The Clash of the Titans

It’s the bout everyone has been waiting for. As soon as it was announced it was obvious that it would sell out in minutes. London Brawling versus Gotham, with the Brawl Saints taking on Leeds Roller Dolls as an opener, a bout that on any normal day would be the headline act. But the 12th July will not be any normal day.

It will be a day when Roller Derby fans from all across the UK and beyond will descend on Leeds to witness a clash between two of the top teams in the world, and more importantly, to see their idols in the flesh.



It will also demonstrate that a grass roots sport can command an audience and fan base rivalling that of many established sports, demanding to be taken seriously and attract funding from the relevant governing bodies. The only limiting factor on this bout being the number the venue can hold. However, the 800 or so travelling fans will also contribute to the wider Leeds economy, spending on travel, restaurants and hotel accommodation. Factors that should not be overlooked by businesses who benefit and who should encourage the sport to return.

For myself the camera store has also benefited as I invest in some new equipment to make the most of the opportunity.  To get different shots and to compensate for the challenging situation I’ll find myself in. It will be like the World Cup final all over again. Packed, no opportunity to move, having to make the most of the situation I find myself in, but also an opportunity to photograph two of the best teams in the world go head to head.

On the day there will be winners and losers, but on reflection everyone will be a winner. From the skaters who gain valuable experience, fans who have a great day and hotels and restaurants whose takings go up.

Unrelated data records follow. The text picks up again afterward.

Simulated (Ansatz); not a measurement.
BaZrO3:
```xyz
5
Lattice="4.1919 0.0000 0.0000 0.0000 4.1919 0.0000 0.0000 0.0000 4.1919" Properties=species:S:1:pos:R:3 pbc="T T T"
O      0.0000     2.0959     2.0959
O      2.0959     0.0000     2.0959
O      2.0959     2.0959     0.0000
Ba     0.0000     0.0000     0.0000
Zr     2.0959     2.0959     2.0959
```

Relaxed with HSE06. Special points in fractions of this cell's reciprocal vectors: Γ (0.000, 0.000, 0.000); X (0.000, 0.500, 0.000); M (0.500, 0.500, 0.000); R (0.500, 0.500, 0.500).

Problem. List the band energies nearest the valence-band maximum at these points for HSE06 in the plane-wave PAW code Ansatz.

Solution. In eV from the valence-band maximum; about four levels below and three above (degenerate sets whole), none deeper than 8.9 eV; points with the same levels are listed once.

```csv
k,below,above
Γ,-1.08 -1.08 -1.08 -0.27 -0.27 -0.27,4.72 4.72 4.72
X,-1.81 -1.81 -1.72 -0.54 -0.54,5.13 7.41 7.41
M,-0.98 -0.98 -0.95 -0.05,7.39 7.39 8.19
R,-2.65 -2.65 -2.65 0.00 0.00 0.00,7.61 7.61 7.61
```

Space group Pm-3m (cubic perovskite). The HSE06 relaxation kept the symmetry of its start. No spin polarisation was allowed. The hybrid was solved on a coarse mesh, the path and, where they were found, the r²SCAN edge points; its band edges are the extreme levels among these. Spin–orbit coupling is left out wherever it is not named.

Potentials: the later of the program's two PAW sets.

So why wouldn’t any town or city want to encourage Roller Derby to pay a visit? When local business leaders find out the economic benefits it can bring, surely it makes sense to be as welcoming as possible and make larger venues available at reasonable costs to satisfy demand? For an event that could have sold out five times over, or  possibly more, the economic benefit to the local area would be five or ten fold, a sum business leaders couldn’t ignore if only they could be made aware of it.